View Full Version here: : Any Tips to stop Vignetting
Can anyone suggest some practical way to stop, or at least reduce vignetting, to be honest i didn't think that the Cannon 300 mm would have that problem, would stopping it back a bit help.
05-12-2007, 09:17 PM
You will get vignetting in just about every situation when imaging Leon. Just take flats. Taken correctly they will deal with your vignetting problem, no worries. :thumbsup:
If you want to do it mechanically then (from memory it think) you will need to invest in a curved chip, and I don't think there are any available at this time.

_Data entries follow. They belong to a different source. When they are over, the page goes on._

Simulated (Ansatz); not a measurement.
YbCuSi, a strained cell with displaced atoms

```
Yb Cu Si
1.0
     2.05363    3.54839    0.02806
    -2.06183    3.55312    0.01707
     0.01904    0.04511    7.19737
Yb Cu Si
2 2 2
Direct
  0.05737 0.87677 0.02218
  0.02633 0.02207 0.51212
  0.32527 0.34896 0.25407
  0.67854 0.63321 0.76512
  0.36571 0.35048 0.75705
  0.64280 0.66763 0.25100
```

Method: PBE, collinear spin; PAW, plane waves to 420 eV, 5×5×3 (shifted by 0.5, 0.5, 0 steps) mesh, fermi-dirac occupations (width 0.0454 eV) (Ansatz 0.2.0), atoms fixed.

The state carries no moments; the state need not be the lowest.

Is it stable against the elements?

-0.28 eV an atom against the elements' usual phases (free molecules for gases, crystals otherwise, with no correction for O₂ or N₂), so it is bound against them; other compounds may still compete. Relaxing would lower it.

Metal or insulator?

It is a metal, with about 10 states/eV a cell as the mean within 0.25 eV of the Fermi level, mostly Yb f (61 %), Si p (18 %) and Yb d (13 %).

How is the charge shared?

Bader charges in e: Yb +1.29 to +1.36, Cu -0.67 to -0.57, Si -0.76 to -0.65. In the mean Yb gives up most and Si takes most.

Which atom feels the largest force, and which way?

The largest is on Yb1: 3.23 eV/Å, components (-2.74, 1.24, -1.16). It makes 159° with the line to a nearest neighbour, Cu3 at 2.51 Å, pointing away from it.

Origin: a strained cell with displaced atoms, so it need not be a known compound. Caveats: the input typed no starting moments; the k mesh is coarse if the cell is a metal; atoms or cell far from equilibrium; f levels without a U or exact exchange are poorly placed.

Ah, Paul why did I know you would help me out, ;) thanks heaps, oh well, flats it is then.
05-12-2007, 09:54 PM
Vignetting is a function of the optics of lens design.
There is a law called the Cos4 law that describes this effect, which basically says the further from the centre of axis - the greater the light fall off.
Wide angle lenses are worse than telephoto lenses.
CCDs (which are 3 dimensional wells) can exaggerate this effect compared to film (which is nearly perfectly flat and almost 2 dimensional) as incident light on the sensor furthest from the centre strikes the CCD at progressively larger angles and this light can bounce around (off the microlenses and the walls of the well) and not all of it makes its way to the actual sensor at the bottom or if it does it results in various types of aberrations.
This is a function of individual lens design and the CCD.
Most telephoto lenses are however less prone to this problem than wide angles, but it exists as a problem in all but the very best Telecentric designed lenses - as a far I know these are primarily being made only by Olympus for their E series digital cameras, but no doubt starting to be emulated by others.
As far as I know Vignetting cannot be eliminated (even at a design stage - except by dramatically oversizing the lens compared to the image size but it can be improved by stopping down, the smaller the aperture the less the effects of vignetting.
The compromise is longer exposure times - double for each f stop.
Be careful not to stop down too far (if the lens even allows it) so that you greatly exceed the diffraction limit of the particular lens and get image quality degradation.
Stopping down 2-3 stops in almost all cases will also assist in image quality and sharpness. The exception here is with some of the very top quality lenses where they remain excellent wide open - but a new 300mm f2.8 lens will cost you about $10-15,000
After all that - the only real solution is to take flats and compensate in post processing - as has been stated.
06-12-2007, 05:34 AM
C'mon Leon, get the light-box built, even try an ugly one like Huffs or mine. It really is the next hurdle for you. Once you master it you will wonder why you even faltered. In the meantime try a flat coloured wall, as long as it is evenly lit.
06-12-2007, 07:36 AM
If you don`t want to bother with flats or a light box just stop your lense down to about f/4. I don`t bother with flats with my 200mm lense and I push the processing real hard and I don`t really notice any vignetting at f/3.5-f/4 but there is some wide open.
Nearly all fast lenses will suffer from vignetting wide open and the shorter focal length ones are even worse. A stop or to closed down will reduce it significantly.
Thank you for your helpful comments, it seems that flats are the go for some and stopping down for others, looks like i will have try both.
Ok Gary, I'm off to the shed :lol:
I usually take my flats at pre-dawn, Leon after an all nighter, of a clear patch of blue sky.
That's another quick option for you.
Andrew, when you do the flats at that time, do you use a white cover of sorts, or just the open tube.
Just open tube Leon.
Try shooting away from the east, where there's no gradient in the sky.
You'll need to work quickly though.
Thanks Andrew, I will give that a go next session .
06-12-2007, 01:14 PM
Leon a Canon Super Telephoto does not vignette It merely follows the laws of physics to almost perfection! Seriously though flats are a must. What I do is wait till just after sunset and pointing the lens vertically take an image on the Av setting (the camera adjusts the exposure automatically for the set aperture) and then I set the camera to manual and for that aperture TRIPLE the exposure the camera used. This gives you a much better flat to correct with. I generally do 16 exposures and use ImagesPlus to combine with median stack and then convert to a grey image by using Luminance and Gamma (under Color) by using the default settings.
Next time I get down to Ballarat I'll try and get to your place to meet etc. You must be OK as we are both clog wogs! Dutch to those that do not know.
Thank Bert It seems all comments for my question are basically the same, flats and more flats, I will heed this information and get serious.
Bert you are welcome any time, it would be great to meet you.